Perhaps the migration to connected communities is unavoidable, given the ever-increasing disruption of digitalization. The 21-page e-Book, replete with infographics and other compelling visuals, notes that two-thirds of U.S. cities are investing in digital technologies. And industries are changing: 70 percent of all U.S. jobs as of 2016 required workers to have moderate to high digital skill or computer literacy, up from just 5 percent just 14 years earlier. All the while, eight of every 10 Americans now live in cities, with that number expected to rise to 90 percent by the middle of this century. Those constituents are clamoring for a better digital interface with those governing them.
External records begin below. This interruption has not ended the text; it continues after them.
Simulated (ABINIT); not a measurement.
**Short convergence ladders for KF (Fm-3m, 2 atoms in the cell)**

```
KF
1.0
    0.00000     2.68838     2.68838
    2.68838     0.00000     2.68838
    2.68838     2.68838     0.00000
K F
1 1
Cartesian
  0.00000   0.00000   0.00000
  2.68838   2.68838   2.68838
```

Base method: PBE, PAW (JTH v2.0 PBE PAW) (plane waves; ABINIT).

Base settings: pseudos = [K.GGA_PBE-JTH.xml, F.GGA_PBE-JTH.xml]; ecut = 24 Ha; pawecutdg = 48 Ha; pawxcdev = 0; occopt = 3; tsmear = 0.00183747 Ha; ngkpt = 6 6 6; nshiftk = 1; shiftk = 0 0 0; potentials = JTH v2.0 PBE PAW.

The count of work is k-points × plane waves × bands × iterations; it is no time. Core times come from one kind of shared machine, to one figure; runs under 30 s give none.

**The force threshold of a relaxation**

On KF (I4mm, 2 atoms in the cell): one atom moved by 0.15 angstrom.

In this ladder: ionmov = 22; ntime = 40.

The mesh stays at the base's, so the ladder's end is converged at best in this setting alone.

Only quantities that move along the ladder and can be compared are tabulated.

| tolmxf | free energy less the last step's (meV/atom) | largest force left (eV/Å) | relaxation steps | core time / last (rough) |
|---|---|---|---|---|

All of that should incentivize city leaders to start the planning that advances a community’s foundational infrastructure, already straining and long in decline. Such roadmaps now are vital, given that multi-pronged, capital-intensive digital infrastructure projects require careful coordination and can have long lead times for everything from financing and engineering to permitting and construction. Planning also should feature foundational telecommunications, smart sensors, cybersecurity, and data science and analytics, all of which can lead to configurable, resilient and sustainable operations that evolve with innovation.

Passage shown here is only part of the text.